The disgusted rival, in a fearful passion, wired back:
“Why don’t you keep your old comets chained up?”
Some time ago, in this department, I gave my opinion on the subject of hygienic rules as suggested by Polly’s perplexity over them.85 I think one thing I told her was that she would probably pick up an article next day which would contradict every word that she had just read. Since then, for my own amusement, I’ve been collecting a few of these contradictory statements from various journals, and here they are, suitably coupled together:
“Eat only a light breakfast” and “Breakfast should be the best meal of the day.”
“Always take a good walk before breakfast,” and “Never attempt to do anything on an empty stomach.”

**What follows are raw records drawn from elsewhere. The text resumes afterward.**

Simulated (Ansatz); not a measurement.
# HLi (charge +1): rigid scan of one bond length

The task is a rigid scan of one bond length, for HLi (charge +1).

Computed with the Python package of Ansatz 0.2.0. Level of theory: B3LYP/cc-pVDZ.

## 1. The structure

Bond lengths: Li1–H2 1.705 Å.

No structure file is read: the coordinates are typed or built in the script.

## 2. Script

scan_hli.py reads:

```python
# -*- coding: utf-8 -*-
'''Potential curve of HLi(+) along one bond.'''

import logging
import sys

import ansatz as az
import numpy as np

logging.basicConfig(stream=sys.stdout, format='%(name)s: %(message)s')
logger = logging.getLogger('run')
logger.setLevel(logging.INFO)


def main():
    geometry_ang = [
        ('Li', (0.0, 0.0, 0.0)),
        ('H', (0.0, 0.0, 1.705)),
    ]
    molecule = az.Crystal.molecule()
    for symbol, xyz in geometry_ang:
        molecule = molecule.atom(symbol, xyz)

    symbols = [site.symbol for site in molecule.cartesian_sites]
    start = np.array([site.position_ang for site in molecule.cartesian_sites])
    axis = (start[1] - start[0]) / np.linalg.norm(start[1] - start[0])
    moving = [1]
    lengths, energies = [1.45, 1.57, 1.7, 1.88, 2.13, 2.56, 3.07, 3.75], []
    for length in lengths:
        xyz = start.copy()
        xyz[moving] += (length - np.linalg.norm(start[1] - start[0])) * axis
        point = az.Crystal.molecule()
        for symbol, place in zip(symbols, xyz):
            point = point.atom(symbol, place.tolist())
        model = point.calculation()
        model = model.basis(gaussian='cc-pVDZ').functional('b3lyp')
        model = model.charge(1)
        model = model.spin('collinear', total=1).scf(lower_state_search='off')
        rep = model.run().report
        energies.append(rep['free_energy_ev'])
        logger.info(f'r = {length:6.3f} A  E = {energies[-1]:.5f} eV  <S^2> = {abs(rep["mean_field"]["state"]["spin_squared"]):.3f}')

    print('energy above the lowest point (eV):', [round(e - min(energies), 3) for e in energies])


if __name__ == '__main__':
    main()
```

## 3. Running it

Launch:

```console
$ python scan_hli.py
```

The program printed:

“Take a cold bath the first thing in the morning,” and “The shock to the system in suddenly encountering cold or heat is very injurious.”
“Do not get in the habit of sleeping during the day,” and “Always take a nap in the afternoon.”
“Eat only at meal times,” and “Always eat whenever you feel hungry.”
“Eat no meat,” and “If you would be strong eat plenty of meat.”
“Never eat before going to bed,” and “Always take a light lunch before retiring.”
“Accustom yourself to scanty indulgence in fluids,” and “Drink all the water you can.”
“Make a practice of rising early,” and “Sleep until thoroughly rested no matter how late it is.”
There you are! Just suppose anybody tried to live up to those rules! What would be her fate?
Polly broke her hand-mirror the other day and quarrelled with Jack the same evening – the latter being, to her mind, the logical consequence of the former. “No luck for seven years,” says Polly.
It worries me to think how superstitious Polly is. The idea of anybody in this enlightened age believing that bad luck is attendant on breaking mirrors. Of course, I wouldn’t sit down with thirteen at a table for anything you could give me – but that is an entirely different thing!
We discussed the subject around the table last night, and everybody laughed at Polly. Aunt Janet said that if Polly had passed under a ladder she might make moan, but that it was all nonsense about breaking mirrors. Theodosia said of course it was; the only thing that really brought bad luck was seeing the new moon over your left shoulder. She said she had seen the last moon that way, and she’d never had a bit of luck since.
“My new dress doesn’t fit, and my new hat doesn’t become me, and Jim admires that horrid girl who is visiting the B’s,” she said dolefully.
Ted howled at us and said we were all idiots “except Cynthia.” You see, I hadn’t said a word about my little odd-number belief. It is wonderful what a reputation for wisdom you can gain if you only keep mum!
But I happen to know that Ted carries a four-leaf clover about in his pocket-book.
Speaking of the new moon reminds me that I saw it over the right shoulder, and a very pretty picture into the bargain, when I was going down Pleasant street the other evening. There was the moon, right over the dark head of the lion on the monument,86 like a golden fairy boat piloted by one great white star, afloat in a sea of silvery blue sky, against which the graceful boughs of the leafless trees in the old cemetery came out like a delicate etching.
But, really, Polly has been unlucky of late. The other night, at the M—’s dance, she forgot and sat down on her new tulle sash, and of course it was done for.
Those tulle sashes are lovely things, however, and I advise you to get one if you can remember always to pull it aside before you sit down. Polly’s is – or was – of tulle, brought down to a point in front, where it is held by a rhinestone slide. In the back it is gathered into a huge rosette, with long ends reaching to the bottom of the skirt. These ends are knotted twice, and in each knot is a tiny rhinestone slide. In the centre of the rosette there is also a rhinestone buckle!
But remember – don’t – sit – down – on – it.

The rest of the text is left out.